Equity Bank CEO to address G8 meeting
Kenya, June, 02 2007 -
Equity Bank Chief Executive Officer, Mr James Mwangi, takes to the global stage once again when he addresses leaders from the Group of Eight (G8) countries in Berlin on Monday.The summit, a meeting of the eight countries that shape the world economy, runs from Monday to Friday next week.
US President, Mr George W Bush, is expected to attend as well as leaders from Canada, France, Germany, Japan, Italy, Russia and the United Kingdom.
Mwangi’s keynote address is entitled, Contributions of Micro-credits to Overcoming the Spell of Poverty Also in Africa. It will be followed by a roundtable discussion on making poverty history, a goal G8 countries are under pressure to achieve.
Briefing journalists in Nairobi before flying out for the function, the banker said banking could initiate meaningful change in people’s lives.
"Poverty in this country is defined by the banking infrastructure," Mwangi said.
"Our country has become a conveyor belt for channelling resources out (of the country). It’s time we got out of colonial mentality that all good things must come from Europe and benefited from our own banking systems."
He said the banking industry must make Africa better to avert the only war that will be fought in the future — the war between the haves and have-nots.
Improving accessibility to financial services
Mwangi, who also addressed the G8 gathering in Gleneagles last year, will be speaking on his pet subject of improving accessibility to financial services by low-income sectors of society outside the mainstream economy.

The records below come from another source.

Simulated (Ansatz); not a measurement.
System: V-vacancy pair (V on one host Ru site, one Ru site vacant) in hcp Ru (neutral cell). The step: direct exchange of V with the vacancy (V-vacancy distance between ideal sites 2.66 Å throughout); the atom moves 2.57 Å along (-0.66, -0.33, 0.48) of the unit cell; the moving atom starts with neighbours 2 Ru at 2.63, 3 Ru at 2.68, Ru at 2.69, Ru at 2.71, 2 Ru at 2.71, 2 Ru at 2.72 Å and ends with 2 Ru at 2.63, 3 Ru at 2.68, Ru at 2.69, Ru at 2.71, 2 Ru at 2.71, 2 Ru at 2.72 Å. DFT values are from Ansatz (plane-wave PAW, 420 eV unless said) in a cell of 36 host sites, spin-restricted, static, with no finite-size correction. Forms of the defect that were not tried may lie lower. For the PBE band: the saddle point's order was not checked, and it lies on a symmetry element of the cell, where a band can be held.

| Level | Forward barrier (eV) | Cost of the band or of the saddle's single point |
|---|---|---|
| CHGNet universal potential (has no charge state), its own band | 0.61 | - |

His ideas are based on what he has achieved with Equity Bank, a former building society. Equity has enabled access to banking to over one million people, a third of all bank account holders. However, the bank has only about three per cent of total assets held by banks locally.
Eighty per cent of Kenya’s income earning population remains unbanked due to the absence of models for low-cost service provision.
The G8 Summit will see other renowned international leaders from public, private and civil society organisation address the gathering of the powerful nations on matters affecting the developing world.
Africa has been key in Ms Angela Merkel’s agenda as she plays host for the first time since taking over the reigns of power as German Chancellor.
Mwangi will also have dinner with the G8 Presidents during a retreat at the coastal town of Heiligendamm to receive a joint global microfinance award with Nobel Laureate Prof Muhammad Yunis. The latter was awarded for his work with the Grameen Bank, a microfinance institution credited with helping empower poor communities in Bangladesh.
The duo, reputed as the developing world’s leading lights on microfinance, will then speak to another mass movement parade of the German Protestant Church in Cologne on success in Kenya and India and how the learnings can apply to the movement.
Mwangi said he would put a strong case for micro finance issues and the need to promote innovative partnerships among governments, donors and international organisations, banks, NGOs, the private sector, academia and micro finance clients.